The Definitive Guide To Dress Codes
This article was first published on Stylizen in December 2014.
Ah, the end of the year – it’s the time where the atmosphere is festive, the party invites start to pour in and evenings are spent sipping champagne and cocktails in fabulous clothes. But what kind of clothes exactly?
While the idea of a party is exciting, decoding the listed dress code can be enough to tempt you to decline. Is a short dress acceptable for a black tie event? What exactly is the elusive “Smart Casual”? And do men always need to wear a jacket? To prevent any further fashion faux pas, we’ve put together the definitive guide to dress codes so you can breathe easy this party season. Add it to your favourites, email it to a friend and stick it on your fridge – you’ll want to keep this permanently on hand!
1. Black Tie
While White Tie is the most formal of dress codes, it’s now usually limited to royal and government balls, which leaves Black Tie as the most formal dress code you’re likely to come across. In Australia, it’s often misinterpreted as cocktail wear, so to be on the safe side it’s best to stick to traditional interpretations – after all, it’s a rare occasion that allows us to get so dressed up.
For men, nothing less than a tuxedo will do, worn with a white dinner shirt and black bow tie (bonus points if you tie it yourself!). Accessories like cuff links are essential for extra finesse and are the one item you can play around with. For women, black tie calls for a floor length gown in fabrics that feel luxurious on the skin, accessorised with fine jewellery, a small clutch and heels. The whole point is to feel dressed up and glamorous. In the context of a wedding, take “formal” to mean the same as Black Tie.

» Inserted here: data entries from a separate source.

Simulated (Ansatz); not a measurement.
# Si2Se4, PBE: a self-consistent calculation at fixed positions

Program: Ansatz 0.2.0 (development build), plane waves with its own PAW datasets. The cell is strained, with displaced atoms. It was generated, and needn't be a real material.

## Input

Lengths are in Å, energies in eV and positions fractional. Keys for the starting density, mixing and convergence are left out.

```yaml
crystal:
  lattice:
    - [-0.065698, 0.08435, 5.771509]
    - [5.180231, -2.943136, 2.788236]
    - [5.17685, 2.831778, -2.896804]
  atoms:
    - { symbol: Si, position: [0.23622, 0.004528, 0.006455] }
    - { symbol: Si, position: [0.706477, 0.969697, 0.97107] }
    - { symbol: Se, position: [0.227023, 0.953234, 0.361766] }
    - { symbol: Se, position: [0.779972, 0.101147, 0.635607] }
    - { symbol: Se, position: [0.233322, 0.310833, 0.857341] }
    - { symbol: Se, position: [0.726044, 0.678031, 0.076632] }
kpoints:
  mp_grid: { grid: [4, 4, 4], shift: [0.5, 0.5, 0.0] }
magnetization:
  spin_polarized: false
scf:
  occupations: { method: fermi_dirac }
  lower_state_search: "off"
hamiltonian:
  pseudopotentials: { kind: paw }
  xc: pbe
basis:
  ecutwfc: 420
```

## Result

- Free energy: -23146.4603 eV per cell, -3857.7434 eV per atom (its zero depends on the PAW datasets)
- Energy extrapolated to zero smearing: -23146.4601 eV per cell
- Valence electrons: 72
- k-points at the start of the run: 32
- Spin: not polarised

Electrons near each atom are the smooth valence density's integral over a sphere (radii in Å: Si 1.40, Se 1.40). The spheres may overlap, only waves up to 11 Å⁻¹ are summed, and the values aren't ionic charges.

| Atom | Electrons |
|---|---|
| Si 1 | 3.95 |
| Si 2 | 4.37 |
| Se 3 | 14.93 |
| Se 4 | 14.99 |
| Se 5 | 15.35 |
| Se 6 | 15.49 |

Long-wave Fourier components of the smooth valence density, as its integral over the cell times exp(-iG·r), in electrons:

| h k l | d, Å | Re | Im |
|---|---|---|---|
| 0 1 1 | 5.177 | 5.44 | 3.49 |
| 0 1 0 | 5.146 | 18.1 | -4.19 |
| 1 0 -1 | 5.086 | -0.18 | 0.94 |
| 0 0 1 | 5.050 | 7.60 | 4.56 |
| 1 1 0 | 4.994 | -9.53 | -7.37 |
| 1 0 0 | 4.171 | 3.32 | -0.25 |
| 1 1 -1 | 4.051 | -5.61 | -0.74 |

Cocktail is probably the most popular dress code you’ll come across this season, and while a step down from Black Tie, it is still considered to be rather formal. For men, a black suit is an absolute must, with a three piece suit a fun and appropriate way to go for something different. A classic white shirt is required, but a normal neck tie will suffice. A skinny tie with a slim fit suit is a current way to look stylish and sharp.
For women, this is the perfect time to bring out a killer cocktail dress, whether it’s a classic LBD or something more influenced by current trends. Knee length is advisable although it can be strapless, while typical colours include black, white, jewel tones or metallics. Interesting details such as lace or beading lift up a dress or bring your bling with bold jewellery and an evening clutch. For a va va voom cocktail look, channel Yves Saint Laurent’s Le Smoking by wearing a fitted Tuxedo paired with a silk blouse, or dare to bare by wearing nothing under the jacket. An evening jumpsuit in a luxurious silk is also a great option.
3. Smart Casual
Ah, the ambiguous Smart Casual dress code. While the meaning can be vague and differ from person to person, the general rule of Smart Casual means a more relaxed, but still smart dress code where a tie is not required. However most occasions will still require either a suit or jacket and trouser combination – and absolutely no jeans. A safe yet stylish option in the warmer months is a blazer, chinos (beige or blue) and a collared shirt in a complementary pale colour. A patterned shirt such as checks or stripes is also acceptable.
It’s a little harder to pin down exactly what smart casual means for women, but it is a great opportunity to wear separates. A silky blouse and pencil skirt, or a great pair of tailored trousers is a winning combination, as is a jumpsuit. Heels and a small chain shoulder handbag finish off the look.